Notice that the law said if the charge is true that the woman is not a virgin. Truth under the Law of Moses was established by two or three witnesses. "A single witness shall not rise up against a man on account of any iniquity or any sin which he has committed; on the evidence of two or three witnesses a matter shall be confirmed" (Deuteronomy 19:15). A lack of evidence is not a witness. The husband's charge is also not a witness since he is the one making the accusation. Thus, two or more independent pieces of evidence would need to be shown that the woman had sex, prior to marriage, with other men. If the truth is established then the woman received the death penalty at the doorway of her family's house. Why? Because the family was involved in lying about her status to gain a larger dowry and because an engaged woman who consents to have sex prior to marriage receives the death penalty (Deuteronomy 22:23-24). Another law also states that the death penalty cannot be carried out without multiple independent witnesses (Deuteronomy 17:6).

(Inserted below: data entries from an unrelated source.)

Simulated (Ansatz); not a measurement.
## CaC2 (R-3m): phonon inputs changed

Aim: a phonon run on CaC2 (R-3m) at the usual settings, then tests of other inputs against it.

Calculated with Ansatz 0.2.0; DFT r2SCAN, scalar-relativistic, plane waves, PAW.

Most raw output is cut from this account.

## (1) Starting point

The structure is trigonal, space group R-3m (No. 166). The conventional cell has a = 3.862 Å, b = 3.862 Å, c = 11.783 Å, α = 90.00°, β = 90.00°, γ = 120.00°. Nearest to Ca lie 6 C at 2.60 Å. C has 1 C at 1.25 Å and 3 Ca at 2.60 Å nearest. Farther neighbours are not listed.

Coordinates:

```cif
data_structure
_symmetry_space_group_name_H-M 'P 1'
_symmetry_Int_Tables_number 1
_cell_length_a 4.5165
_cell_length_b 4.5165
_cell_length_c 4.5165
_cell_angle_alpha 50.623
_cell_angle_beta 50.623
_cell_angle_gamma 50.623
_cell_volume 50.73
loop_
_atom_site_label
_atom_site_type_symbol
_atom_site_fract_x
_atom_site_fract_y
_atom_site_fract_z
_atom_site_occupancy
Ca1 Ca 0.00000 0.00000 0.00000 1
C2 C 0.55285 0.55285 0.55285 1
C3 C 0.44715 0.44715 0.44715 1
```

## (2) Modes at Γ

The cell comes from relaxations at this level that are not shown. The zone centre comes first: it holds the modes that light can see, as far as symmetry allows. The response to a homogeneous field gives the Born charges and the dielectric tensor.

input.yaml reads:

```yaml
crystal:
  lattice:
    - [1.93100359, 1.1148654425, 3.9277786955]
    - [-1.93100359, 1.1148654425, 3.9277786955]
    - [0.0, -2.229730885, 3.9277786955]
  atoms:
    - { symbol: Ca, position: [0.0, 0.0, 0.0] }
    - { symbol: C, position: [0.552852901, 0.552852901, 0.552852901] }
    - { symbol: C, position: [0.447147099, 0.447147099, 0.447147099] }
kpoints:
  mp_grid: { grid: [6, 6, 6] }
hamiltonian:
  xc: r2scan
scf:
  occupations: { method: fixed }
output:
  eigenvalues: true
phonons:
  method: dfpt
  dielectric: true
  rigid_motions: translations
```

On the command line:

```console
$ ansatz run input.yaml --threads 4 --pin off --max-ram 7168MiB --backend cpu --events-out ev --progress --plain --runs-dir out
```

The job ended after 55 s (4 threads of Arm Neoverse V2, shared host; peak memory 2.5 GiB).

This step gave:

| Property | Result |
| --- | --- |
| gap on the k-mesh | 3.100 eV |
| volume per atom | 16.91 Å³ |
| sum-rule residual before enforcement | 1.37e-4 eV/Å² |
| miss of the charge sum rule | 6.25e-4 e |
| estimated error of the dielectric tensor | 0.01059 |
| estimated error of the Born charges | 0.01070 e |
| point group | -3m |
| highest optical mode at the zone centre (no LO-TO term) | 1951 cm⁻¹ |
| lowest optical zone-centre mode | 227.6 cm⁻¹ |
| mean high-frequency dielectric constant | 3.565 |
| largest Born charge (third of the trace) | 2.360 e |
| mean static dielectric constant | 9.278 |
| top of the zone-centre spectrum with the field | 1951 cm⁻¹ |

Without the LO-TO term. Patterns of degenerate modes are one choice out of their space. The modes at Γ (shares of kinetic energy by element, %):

By the way, Deuteronomy 22:23-24 also states that the man who has sex with her is also put to death. It would seem that in trying to prove that his wife was committing fornication prior to marriage, the husband is not going to be able to get other men to admit that they had sex with her because that would put their own lives at risk. In other words, the husband would have a really difficult time proving his case.
What this law does is eliminate "buyer's remorse" in weddings where a man marries a woman and then after a short while decides he made a mistake and wants a different wife. Slandering his wife will likely result in him receiving a very stiff fine. (God doesn't tolerate lying.) Only in a case where the husband can prove that he was lied to about the woman he was marrying was the death penalty invoked.